Kmeans
polars_ts.clustering.kmeans
K-Means clustering for time series with DTW Barycentric Averaging (DBA).
Uses DTW-based distances for the assignment step and DBA for the centroid update step, producing synthetic centroids that better represent cluster averages than medoid-based approaches.
TimeSeriesKMeans
K-Means clustering for time series using DBA centroids.
Parameters
n_clusters
Number of clusters. Default 2.
metric
Distance metric name. Currently only "dtw" is supported
(DBA requires DTW alignment paths). Default "dtw".
max_iter
Maximum number of k-means iterations. Default 50.
dba_max_iter
Maximum DBA refinement iterations per centroid update. Default 30.
seed
Random seed for initial centroid selection. Default 42.
**distance_kwargs
Extra keyword arguments forwarded to the distance function.
fit(df, id_col='unique_id', target_col='y')
Fit k-means clustering with DBA centroids.
Parameters
df
DataFrame with columns id_col and target_col.
id_col
Column identifying each time series.
target_col
Column with the time series values.
Returns
self
_assign(series_list, centroids)
Assign each series to the nearest centroid using DTW distance.
_dtw_distance(s, t)
staticmethod
Compute DTW distance between two series.
_update_centroids(series_list, assignments)

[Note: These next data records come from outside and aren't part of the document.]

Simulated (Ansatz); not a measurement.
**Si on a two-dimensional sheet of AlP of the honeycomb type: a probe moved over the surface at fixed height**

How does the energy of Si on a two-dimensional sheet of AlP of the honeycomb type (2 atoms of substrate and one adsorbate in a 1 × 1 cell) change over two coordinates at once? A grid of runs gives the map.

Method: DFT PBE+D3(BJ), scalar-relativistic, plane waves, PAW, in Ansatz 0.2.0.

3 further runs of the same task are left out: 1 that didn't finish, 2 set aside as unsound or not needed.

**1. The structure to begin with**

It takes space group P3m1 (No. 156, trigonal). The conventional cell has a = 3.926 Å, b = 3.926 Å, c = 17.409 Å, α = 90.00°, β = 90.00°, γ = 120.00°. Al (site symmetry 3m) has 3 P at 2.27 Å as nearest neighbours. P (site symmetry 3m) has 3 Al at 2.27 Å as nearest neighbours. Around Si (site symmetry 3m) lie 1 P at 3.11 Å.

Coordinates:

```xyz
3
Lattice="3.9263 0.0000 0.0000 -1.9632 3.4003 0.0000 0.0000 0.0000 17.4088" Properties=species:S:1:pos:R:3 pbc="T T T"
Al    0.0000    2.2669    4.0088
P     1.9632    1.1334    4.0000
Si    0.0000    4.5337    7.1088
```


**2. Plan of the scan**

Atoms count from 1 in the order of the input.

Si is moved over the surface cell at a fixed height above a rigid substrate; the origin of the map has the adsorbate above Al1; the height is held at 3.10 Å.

Recompute centroids via DBA.
kmeans_dba(df, k, method='dtw', max_iter=50, seed=42, id_col='unique_id', target_col='y', **distance_kwargs)
K-Means clustering with DBA centroids (convenience function).
Parameters
df
DataFrame with columns id_col and target_col.
k
Number of clusters.
method
Distance metric name (e.g. "dtw"). Default "dtw".
max_iter
Maximum k-means iterations.
seed
Random seed for reproducibility.
id_col
Column identifying each time series.
target_col
Column with the time series values.
**distance_kwargs
Extra keyword arguments forwarded to the distance function.
Returns
pl.DataFrame
DataFrame with columns [id_col, "cluster"].